Greece's financial troubles have slipped from the headlines lately, but the financial apocalypse that began there with the Great Recession continues. Now the Organization for Economic Cooperation and Development has made it clear it wants the rest of the developed world to imitate Greece, as it stated in a recent report:
Fiscal redistribution through taxes and transfers plays a crucial role in containing the impact of market income inequality on disposable income… Policies aimed at promoting growth should consider how growth will have an impact on many other outcomes, and how to ensure that those policies avoid the “grow first, distribute later” assumption that has characterised the economic paradigm until recently. It is now clear that growth strategies need to consider from the outset the way in which their benefits will be distributed to different income groups. … Inequalities tear at the fabric of our societies. Inequality of incomes translates seamlessly into inequality of opportunities for children, including education, health and jobs, and lower future prospects to flourish individually and collectively. …inequalities are reaching a tipping point.
Strengthening inheritance and gift taxes can support inclusive growth. … Inheritance taxes can…help achieve intergenerational equity goals. …In order to be effective, inheritance taxes must also be combined with taxes on gifts and wealth transfers during the taxpayers’ lifetime, as well as with measures to address avoidance and evasion.
Sufficiently generous unemployment benefits and social-assistance systems with a wide coverage are also a key.Boiled down, the OECD is saying the poor have given the rich an ultimatum: pay us or we'll tear your society apart. But Greece's problems come from its attempt to pay the extortioner. For decades it sought to reduce inequality by taxing the rich and giving to the poor. Eventually, taxing the wealthy didn't provide enough revenue to pay the poor so the government had to borrow from wealthier nations to keep the extortion payments going. By 2008 it could no longer repay the debt. And if extortion doesn't motivate us, the OECD threatens economic growth:
Widespread increases in income inequality are a source of concern…for their potential impact on economic performance. …recent OECD work estimates that rising inequality between 1985 and 2005 might have contributed to knocking more than 4 percentage points off growth between 1990-2010.

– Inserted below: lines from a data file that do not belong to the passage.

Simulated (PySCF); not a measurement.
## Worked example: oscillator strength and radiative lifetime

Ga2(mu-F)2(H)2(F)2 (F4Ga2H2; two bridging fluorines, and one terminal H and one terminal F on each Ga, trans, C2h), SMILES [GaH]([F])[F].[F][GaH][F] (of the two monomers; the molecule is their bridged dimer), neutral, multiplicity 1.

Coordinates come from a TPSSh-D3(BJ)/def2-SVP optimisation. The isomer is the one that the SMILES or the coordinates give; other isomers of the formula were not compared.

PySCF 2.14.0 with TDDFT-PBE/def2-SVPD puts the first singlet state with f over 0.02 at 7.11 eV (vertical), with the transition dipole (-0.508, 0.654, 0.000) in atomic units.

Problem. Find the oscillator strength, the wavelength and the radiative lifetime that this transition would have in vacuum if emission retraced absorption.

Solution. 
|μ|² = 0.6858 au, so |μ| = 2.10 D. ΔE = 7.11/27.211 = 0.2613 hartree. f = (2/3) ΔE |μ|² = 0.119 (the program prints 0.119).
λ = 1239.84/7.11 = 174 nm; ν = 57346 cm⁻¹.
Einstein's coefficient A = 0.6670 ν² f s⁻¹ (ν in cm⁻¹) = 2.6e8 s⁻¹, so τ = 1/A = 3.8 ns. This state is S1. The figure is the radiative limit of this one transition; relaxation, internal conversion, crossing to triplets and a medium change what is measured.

Mainstream economics assumes growth just happens. It’s autonomous, as they say. Profits automatically re-invest themselves in the appropriate plants and equipment. That’s why CEO’s make too much in the fevered imagination of the left. They don’t do anything that a monkey with two bananas couldn’t do. And since growth just happens, no amount of taxation will hinder it. But the OECD claims that inequality can hinder growth.
OECD economists appear to be completely ignorant of economic history. Nobel-Prize winner Robert Fogel wrote in Escape from Hunger and Premature Death that freer markets reduced inequality in the England from about 90 as measured by the Gini index in 1700 to about 45 by 1900. The US probably followed a similar trajectory. The US then continued to reduce inequality to about 30 in the 1960s. It has risen since then to around 35 and the left is hysterical.
Economists obsessed with inequality should ask themselves how is it that inequality has been rising in the West, including socialist Europe, during decades in which we have become more socialist? The US implemented the welfare state in the 1930s. Then in the 1960s the US launched Johnson's Great Society war on poverty with vastly increased payments to the elderly and poor. Clinton put minor restrictions on welfare payment in the 1990s, but today the US is spending vastly more on reducing inequality than ever in its history, yet inequality is growing. How is that possible?
The answer is that socialism increases inequality. Socialism has never reduced inequality. Some of the greatest inequality in the world existed in the communist nations of the USSR and China. Inequality is off the charts in the socialist paradise of North Korea. Socialism increases equality among the masses by making everyone equally poor, but the elite, such as Al Gore, become increasingly rich. While 30 million people were starving to death in the USSR and China the elite in the Communist Party lived liked princes.
Arnold Kling predicted that mainstream economics will become increasingly socialist and the OECD is proving him correct. Of course, it's well known that Richard Ely founded of the American Economic Association to promote German style socialism in the US. Catering to the OECD's obsession with inequality will plunge all of the West into the sink hole of socialism behind Greece.